Not sure if I fully understand the architecture you are describing above and I guess it all depends on the type of game. A shooter would probably have a much different arch than an MMO or a MOBA, but let me just briefly describe what we are doing with Defold atm.
We are creating a casual shooter (releasing a very new and different version in a few weeks) and have built the whole multiplayer part (server/client) on Defold meanwhile having all the metadata backend (player profle, inventory, settings, leaderboards, matchmaking, clans, rewards, items etc etc) on Gamesparks.

We also are utilising Gamelift which helps out with starting enough instances of gameservers whenever needed and is the middle tech between the matchmaking on gamesparks and the actual defold process running on a Amazon server.

The network code is created from scratch using lua sockets and we are very happy to have created it in a way that it is using the benefits of Defolds message-posting when propagating out the events to client/server.

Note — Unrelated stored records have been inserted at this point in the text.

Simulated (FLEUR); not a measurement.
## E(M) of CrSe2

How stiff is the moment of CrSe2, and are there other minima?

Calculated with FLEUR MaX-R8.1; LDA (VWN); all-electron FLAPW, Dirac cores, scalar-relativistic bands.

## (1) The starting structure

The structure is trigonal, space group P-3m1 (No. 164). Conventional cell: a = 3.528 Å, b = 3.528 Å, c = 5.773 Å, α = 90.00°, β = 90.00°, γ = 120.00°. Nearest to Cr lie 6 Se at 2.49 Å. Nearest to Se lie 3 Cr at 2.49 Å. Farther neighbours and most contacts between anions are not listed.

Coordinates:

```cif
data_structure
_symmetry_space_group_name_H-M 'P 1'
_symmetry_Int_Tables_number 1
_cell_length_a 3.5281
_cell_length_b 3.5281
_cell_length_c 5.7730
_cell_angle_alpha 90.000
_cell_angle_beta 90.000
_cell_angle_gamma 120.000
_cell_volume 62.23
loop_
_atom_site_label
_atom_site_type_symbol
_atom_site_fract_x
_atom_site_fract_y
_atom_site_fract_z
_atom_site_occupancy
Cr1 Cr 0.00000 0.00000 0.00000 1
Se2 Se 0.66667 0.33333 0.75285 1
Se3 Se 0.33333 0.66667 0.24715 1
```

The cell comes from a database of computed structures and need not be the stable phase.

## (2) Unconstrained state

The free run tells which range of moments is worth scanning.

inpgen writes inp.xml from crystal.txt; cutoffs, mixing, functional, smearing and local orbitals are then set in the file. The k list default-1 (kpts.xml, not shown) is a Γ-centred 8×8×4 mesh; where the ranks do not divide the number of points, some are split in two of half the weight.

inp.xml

The gameserver is authoritative and decides all physics, collision-detection, health-deduction, well mostly all game logic and the client is just a stupid renderer of whats happening serverside.
Server right now runs on a tickrate of 30 ticks/sec having no problem keeping track of 12-18 players in the same room with very little memory and processing print.

I will soon be able to stream a lot more where I actually can show and talk a lot more about what we did and how we did it. But before that we need to get this baby out to appstore.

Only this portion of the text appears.